Paul Verhoeven’s Elle is one wickedly perverse, end-of-the-world, ice-cold erotic whodunit. It’s not really a thriller as much as a fascinating character study of Isabelle Huppert‘s Michele, a 50something owner of a Parisian videogame company that creates violent rape fantasies, and how a series of assaults and shocks that befall her character are reflective of Michele’s pathology and that of the general drift of social mores these days.
So Elle is partly social criticism and partly a kind of sex comedy. Except you can’t really call it comedic or farcical. Well, you can but the humor is flavored with a chilly, amoral undertow that smothers the hah-hah. But it’s constantly amusing. And the film is sharp, direct and fat-free — the best or least problematic Verhoeven film since Basic Instinct or even Robocop. It runs 130 minutes but feels like 100, if that.
Elle is partly a kinky sex fantasia (i.e., get to know your rapist), partly a twisted tale of perverse karma stretching back decades, partly a portrait of social dysfunction and moral indifference, partly a Verhoeven-styled wicked game movie (he’s always been into kinky abandon of one kind of another), and partly a woman’s empowerment saga. I found it completely pleasurable despite the fact that the air conditioning wasn’t working in Scotiabank #2. It was awful in there.

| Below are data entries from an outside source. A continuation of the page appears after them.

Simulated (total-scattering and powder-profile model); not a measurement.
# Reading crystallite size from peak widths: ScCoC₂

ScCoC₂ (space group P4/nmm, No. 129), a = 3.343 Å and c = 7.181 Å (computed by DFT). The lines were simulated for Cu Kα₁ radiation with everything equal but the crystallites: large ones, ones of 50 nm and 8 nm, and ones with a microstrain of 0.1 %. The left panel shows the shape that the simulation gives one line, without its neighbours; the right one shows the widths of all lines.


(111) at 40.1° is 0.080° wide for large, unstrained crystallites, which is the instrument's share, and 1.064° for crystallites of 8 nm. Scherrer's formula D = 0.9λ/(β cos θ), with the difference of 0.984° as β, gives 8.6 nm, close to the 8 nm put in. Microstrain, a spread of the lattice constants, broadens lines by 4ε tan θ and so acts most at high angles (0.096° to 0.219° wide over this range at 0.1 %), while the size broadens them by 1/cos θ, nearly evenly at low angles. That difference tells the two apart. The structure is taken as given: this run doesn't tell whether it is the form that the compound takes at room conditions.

David Birke‘s screenplay is adapted from Philippe Djian’s novel, but it really feels like Satan wrote it. Satan in a dry, whimsical, fuck-all mood.
It starts with Michele, a resident of a tony Paris suburb, being brutally raped by some guy whose face is covered by a black head mask. This being a Verhoeven film, Michelle is shocked and traumatized and perhaps a little bit turned on by the attack.
The film is more or less about Michele’s decision to find out who the assailant is on her own — no cops. Is it a total stranger, some boilerplate rapist? Or Kurt (Lucas Prisor), a somewhat disapproving guy who works at her videogame company? Is it her next-door neighbor, Patrick (Laurent Lafitte), a banker married to a pretty goody-two-shoes Catholic? Her sometime lover Robert (Christian Berkel), who’s marred to Michele’s best friend and business partner, Anna (Anne Consigny)?
Her 20something son Vincent (Jonas Bloquet) is not a suspect, but he’s a sucker and a weakling who’s in love with a ball-busting neurotic, Josie (Alice Isaac), who early on gives birth to a kid who clearly hasn’t been co-sired by Vincent. Also involved is Michele’s oddball mother (Judith Magre) who’s planning on marrying a much-younger guy, and her father, a surburban mass murderer who’s been serving a life sentence since the ’70s.
Huppert is fantastic as Michele. She’s been playing take-it-or-leave-it types, erotic obsessives and eccentrics (Michael Haneke‘s The Piano Teacher is a standout in this regard) for so long that her Elle outing feels like a variation on a theme. But she so owns this kind of thing.